- Nearly 88% of participating residents voted against metallic mining in a municipal referendum in Asunción Mita, in southeastern Guatemala.
- Locals fear the Cerro Blanco gold mining project would pollute soil and water sources, affecting the health of residents and crops.
- There is also strong opposition in nearby El Salvador to the mine as it is located near a tributary of the Lempa River that provides water for millions of Salvadorans.
- Cerro Blanco owner Bluestone Resources, the Guatemalan Ministry of Energy and Mines and a local pro-mining group contest the legality of the referendum.
ASUNCIÓN MITA, Guatemala – Cecilia López and Luz Elena González were in good spirits as they left, walking beneath blue and white plastic streamers strung across the school property in the community of Tiucal. The 24-year-old friends had just voted in a referendum on mining in the municipality of Asunción Mita, home to more than 50,000 people in southeastern Guatemala.
“This is something that affects everyone,” López told Mongabay, explaining that residents in their farming village are worried mining could pollute the water and soil, affecting onion, maize, bean and other crops.

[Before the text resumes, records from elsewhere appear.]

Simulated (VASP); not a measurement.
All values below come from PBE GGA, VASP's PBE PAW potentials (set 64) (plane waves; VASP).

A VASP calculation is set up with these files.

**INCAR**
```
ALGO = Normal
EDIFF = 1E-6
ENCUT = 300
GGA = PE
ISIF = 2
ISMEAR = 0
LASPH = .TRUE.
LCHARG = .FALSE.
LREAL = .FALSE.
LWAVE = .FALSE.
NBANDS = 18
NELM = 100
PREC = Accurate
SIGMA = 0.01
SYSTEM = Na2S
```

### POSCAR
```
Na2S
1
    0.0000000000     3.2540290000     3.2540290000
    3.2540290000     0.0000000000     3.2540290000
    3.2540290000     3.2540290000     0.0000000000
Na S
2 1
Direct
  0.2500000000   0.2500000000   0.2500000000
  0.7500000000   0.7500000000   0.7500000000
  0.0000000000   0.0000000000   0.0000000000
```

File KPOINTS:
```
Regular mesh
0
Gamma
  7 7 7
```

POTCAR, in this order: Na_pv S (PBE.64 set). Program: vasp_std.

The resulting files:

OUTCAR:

“They say it is development, but the land is where our food comes from,” said González, a middle school teacher. “We hope the votes are no to mining.”
The vast majority of participating voters rejected metallic mining projects in the referendum held on September 18 in Asunción Mita. Residents are concerned about the impacts a Canadian-owned gold mining project would have on local water sources and a major river downstream in nearby El Salvador. Following the vote, however, the mining company, Guatemalan Ministry of Energy and Mines and industry groups have all contested the legality of the referendum.
Casting their ballots at the same six polling stations used in general elections, 87.98% of participating registered voters in Asunción Mita rejected mining.
Of the 8,503 participants, 7,481 residents voted against mining, 904 residents voted for it, and the remaining 118 ballots were spoiled or blank. Nearly 28% of just over 30,000 registered voters took part in the referendum, surpassing the 20-percent mark required for the results to be binding for the municipal government.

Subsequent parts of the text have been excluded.